ELECTION ANALYSIS

Why Obama Is Leading in Swing States

Updated: October 1, 2012 | 2:40 p.m.
October 1, 2012 | 1:03 p.m.

President Obama greets supporters after speaking at a campaign event at Desert Pines High School on Sunday in Las Vegas. (AP Photo/Pablo Martinez Monsivais)

Across most of the presidential battleground states, particularly in the Midwest, President Obama’s lead rests on a surprisingly strong performance among blue-collar white women who usually tilt toward the GOP.

A National Journal analysis of recent polling results across 11 states considered battlegrounds shows that in most of them, Obama is running considerably better than he is nationally among white women without a college education. Obama’s gains with these so-called “waitress moms” are especially pronounced in heartland battlegrounds like Iowa, Ohio, and Wisconsin.


GRAPHIC: Obama's Battleground Boost

Combined with his continued support among other elements of his “coalition of the ascendant,” including young people, minorities, and college-educated women, these advances among blue-collar women have been enough to propel Obama to the lead over Republican Mitt Romney in the most recent public surveys in all 11 states (albeit in some cases within the polls’ margins of error).

Democrats say blue-collar women have been the principal, and most receptive, target for their extended ad barrage portraying Romney as a plutocrat who is blind, if not indifferent, to the struggles of average families.

“Advertising matters, and a lot of the advertising is aimed at that group,” said Democratic pollster Geoff Garin, who is advising the pro-Obama super PAC Priorities USA. “That’s certainly been our No. 1 priority.”

Garin earlier this year described the movement of blue-collar women in battleground states toward Obama as “the demographic development of the summer” and the Obama campaign has tracked the same shift. A Republican strategist familiar with the Romney campaign’s thinking agreed that Obama’s improving position among these economically strained, often culturally conservative women has keyed his rise in most battleground states. “The sheer weight of their advertising, and the shows they targeted that advertising on, it is [aimed at] lower-income, white, working women,” the GOP strategist said. “They are being pounded with this stuff.”

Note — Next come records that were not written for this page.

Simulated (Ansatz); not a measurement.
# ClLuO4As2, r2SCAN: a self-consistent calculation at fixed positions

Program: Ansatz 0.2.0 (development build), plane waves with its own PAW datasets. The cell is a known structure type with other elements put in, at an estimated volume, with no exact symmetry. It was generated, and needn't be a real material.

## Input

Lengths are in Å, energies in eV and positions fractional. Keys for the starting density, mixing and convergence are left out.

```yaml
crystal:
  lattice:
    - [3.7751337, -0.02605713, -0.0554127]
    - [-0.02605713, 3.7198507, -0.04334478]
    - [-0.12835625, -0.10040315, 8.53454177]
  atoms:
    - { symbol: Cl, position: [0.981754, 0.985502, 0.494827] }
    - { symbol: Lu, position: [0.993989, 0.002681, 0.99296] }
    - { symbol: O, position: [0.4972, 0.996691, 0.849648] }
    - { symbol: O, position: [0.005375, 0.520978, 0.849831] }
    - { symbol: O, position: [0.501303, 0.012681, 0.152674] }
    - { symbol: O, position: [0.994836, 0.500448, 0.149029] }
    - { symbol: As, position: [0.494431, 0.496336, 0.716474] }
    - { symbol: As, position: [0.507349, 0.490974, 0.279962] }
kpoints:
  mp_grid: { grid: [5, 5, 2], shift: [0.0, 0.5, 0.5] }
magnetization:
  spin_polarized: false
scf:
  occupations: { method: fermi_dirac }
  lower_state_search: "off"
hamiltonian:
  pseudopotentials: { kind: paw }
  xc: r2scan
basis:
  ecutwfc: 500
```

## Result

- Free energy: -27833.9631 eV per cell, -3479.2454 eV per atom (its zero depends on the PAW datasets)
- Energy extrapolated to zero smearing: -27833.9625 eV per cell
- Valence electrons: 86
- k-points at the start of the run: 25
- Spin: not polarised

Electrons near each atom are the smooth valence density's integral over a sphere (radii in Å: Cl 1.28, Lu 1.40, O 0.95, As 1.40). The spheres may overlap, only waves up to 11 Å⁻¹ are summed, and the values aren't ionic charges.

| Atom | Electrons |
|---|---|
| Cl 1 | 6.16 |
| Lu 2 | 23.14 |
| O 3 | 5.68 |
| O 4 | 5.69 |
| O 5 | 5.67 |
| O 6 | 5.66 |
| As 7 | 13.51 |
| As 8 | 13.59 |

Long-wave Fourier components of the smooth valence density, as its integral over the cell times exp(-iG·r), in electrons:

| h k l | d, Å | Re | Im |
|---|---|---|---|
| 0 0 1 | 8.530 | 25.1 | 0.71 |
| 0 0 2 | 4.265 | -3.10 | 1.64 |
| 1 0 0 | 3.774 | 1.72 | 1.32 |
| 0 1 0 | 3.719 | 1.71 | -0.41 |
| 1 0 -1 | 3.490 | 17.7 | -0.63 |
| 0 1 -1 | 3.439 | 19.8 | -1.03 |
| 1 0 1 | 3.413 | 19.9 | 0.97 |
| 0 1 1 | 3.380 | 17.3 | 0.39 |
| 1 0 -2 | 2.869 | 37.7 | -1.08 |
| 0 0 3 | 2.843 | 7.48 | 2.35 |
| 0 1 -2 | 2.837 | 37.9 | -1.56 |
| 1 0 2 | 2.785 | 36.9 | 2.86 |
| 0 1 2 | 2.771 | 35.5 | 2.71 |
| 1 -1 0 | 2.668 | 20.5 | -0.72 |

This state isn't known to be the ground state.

The powerful new Obama ad that airs the audio of Romney’s hidden-camera “47 percent” remarks, for instance, features three different images of working-class women, each of whom are shown without men present. The spectral opening image, which might have been lifted from a Dorothea Lange photo from the Depression, shows a vulnerable-looking woman surrounded by two children on a barren dirt road. The strong implication is that without the government support Romney is denouncing in the voiceover, the family might be bereft.

The Obama campaign has heavily targeted its ads on daytime shows that attract a large audience of downscale women, including programs like Judge Judy and Dr. Phil, and networks like Lifetime, Bravo, and the Hallmark Channel. “It is just sheer tonnage and carpet bombing,” said the GOP strategist.

The effect is measured in the dynamics evident in the swing states. At National Journal’s request, the pollsters conducting the CBS News/New York Times/Quinnipiac, NBC News/Wall Street Journal/Marist Institute, and CNN/ORC polls of battleground states analyzed their findings to show the results in each state among all minority voters, and then among whites divided into four groups: men and women, with and without a college education (see chart).

In most respects, the state results track national patterns, suggesting that demography usually trumps geography in shaping voter preferences. The exception is the blue-collar white women.

As in the national surveys, Obama’s best group in the battlegrounds is minority voters. For each battleground state in which pollsters were able to provide results among minority voters, Obama is winning at least two-thirds, except for New Hampshire, where the results among the small minority population is probably a polling anomaly. The recent surveys show Obama’s strongest performance among minorities in North Carolina, Ohio, and Pennsylvania, where African-Americans dominate the minority population.

In national surveys, Obama’s best group among whites is invariably college-educated white women, who gave him a 52 percent majority in 2008, significantly better than his showing among the other three groups of white voters. Recent national polls show Obama again drawing between 50 percent of those women (last week’s Allstate/National Journal Heartland Monitor) and 54 percent of them (September surveys by ABC News/Washington Post and the Pew Research Center).

The latest battleground surveys similarly show Obama winning at least 50 percent of college-educated white women in every state except Michigan, Nevada, and North Carolina, and exceeding 55 percent support among them in Colorado, Florida, Iowa, New Hampshire, Ohio, Pennsylvania, and Wisconsin. In most states, he runs better with these women voters than any other group of whites.